Dmitri Shostakovitch

When the Soviet composer Dmitri Shostakovich died in the summer of 1975, The Times labelled him “one of the greatest twentieth century composers and a committed believer in Communism and Soviet power”. This was far from the truth. Although he never made ringing declarations against Stalinist terrors, Shostakovich quietly attempted to retain his independence of thought and sense of humanity. In 1948, in the shadow of Zhdanov’s campaign, Shostakovich, together with Prokofiev, Khachaturian and other Soviet composers, was accused of formalism and “maintaining an anti-people tendency” and none of his major works were performed in public. The composer’s reaction to the campaign against him and the subsequent attacks on Jews as “rootless cosmopolitans” was to withdraw from public view. Yet he was not idle. Many works which could only be performed much later were written in these terrible times for Soviet Jewry. The First Violin Concerto, the vocal cycle From Jewish Folk Poetry and the Fourth Quartet were all inspired by the catastrophe of the Shoah and the final years of Stalin’s misdeeds.

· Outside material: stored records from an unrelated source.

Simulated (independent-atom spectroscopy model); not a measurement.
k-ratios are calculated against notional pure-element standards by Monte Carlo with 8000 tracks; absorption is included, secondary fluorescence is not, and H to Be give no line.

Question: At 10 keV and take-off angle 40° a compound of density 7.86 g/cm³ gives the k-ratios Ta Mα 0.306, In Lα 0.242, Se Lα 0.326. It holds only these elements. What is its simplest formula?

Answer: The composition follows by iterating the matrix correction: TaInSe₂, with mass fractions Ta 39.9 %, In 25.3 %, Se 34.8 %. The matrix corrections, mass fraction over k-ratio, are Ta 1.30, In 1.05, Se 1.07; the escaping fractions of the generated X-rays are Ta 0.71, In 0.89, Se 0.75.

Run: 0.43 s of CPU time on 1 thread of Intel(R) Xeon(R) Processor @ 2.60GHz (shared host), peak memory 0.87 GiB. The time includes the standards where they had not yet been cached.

Shostakovich was well known for his profoundly philosemitic attitude. In his controversial and much disputed “memoirs—as related to Solomon Volkov”, Shostakovich is quoted:  In my youth I came across antisemitism among my peers who thought that Jews were getting preferential treatment. They didn’t remember the pogroms, the ghettos or the quotas. In those years it was almost a mark of sangfroid to speak of Jews with a mocking laugh. It was a kind of opposition to the authorities. I never condoned an anti-Semitic tone, even then, and I didn’t repeat anti-Semitic jokes that were popular then. But I was much gentler about this unworthy trait than I am now. Later I broke with even good friends if they had any anti-Semitic tendencies.

Shostakovich wrote his Thirteenth Symphony in 1962, virtually inviting official disapproval. He set to music five poems by Yevgeny Yevtushenko for solo bass, a male voice chorus and orchestra. The first poem was Yevtushenko’s famous “Babi Yar” which exposed official insensitivity to the mass murder of Jews during the Shoah and to the existence of a Jewish problem in the USSR. Malcolm Macdonald, who compiled the definitive catalogue raisonné of Shostakovich’s works, comments that the composer used words in this work “as an integral part of a weighty symphonic statement (the brief hortatory final choruses of the Second and Third Symphonies are clearly lightweight stuff by comparison); and . . . they are not comfortable words for any audience” (Shostakovich: The Man and his Music, ed C. Norris, 1982).

The day before the first performance of the Thirteenth Symphony, 400 writers, artists and intellectuals were unexpectedly assembled to be informed what was and what was not permissable under the prevailing Soviet wisdom of 1962. Nikita Krushchev formally distanced himself from the Stalinist past by introducing a  hitherto unknown writer to his audience, one Alexander Solzhenitsyn. On the other hand, he attacked the Thirteenth Symphony and specifically “Babi Yar”, proclaiming that there was no antisemitism in the Soviet Union—”but it would be better for the Jews not to hold senior posts since it would provoke resentment”. Krushchev actually asked Shostakovich to call off the performance but the composer refused. The work was thus premiered the following day, 11 December 1962, but the audience was not provided with texts nor did any review subsequently appear in the Soviet press.

Before the Symphony could be performed again, changes were demanded. Yevtushenko obliged by adding two new lines to dilute the “Jewish” content and heighten the “Russian” contribution:

I am proud of the Russia which stood in the path of the invader.

Here, together with Russians and Ukrainians, the Jews were slain in the Babi Yar ravine.

This permitted a second performance in early 1963. Yet the Soviet authorities were still unable to stomach a cultural event on such a sensitive subject. Thus Shostakovich’s Thirteenth Symphony was performed for the third and last time by the Moscow Philharmonic led by Kyril Kondrashin in November 1965. Even under Gorbachev, the pervading influence of glasnost and perestroika has not lead to a new recital of the work—regarded by many as one of Shostakovich’s finest compositions.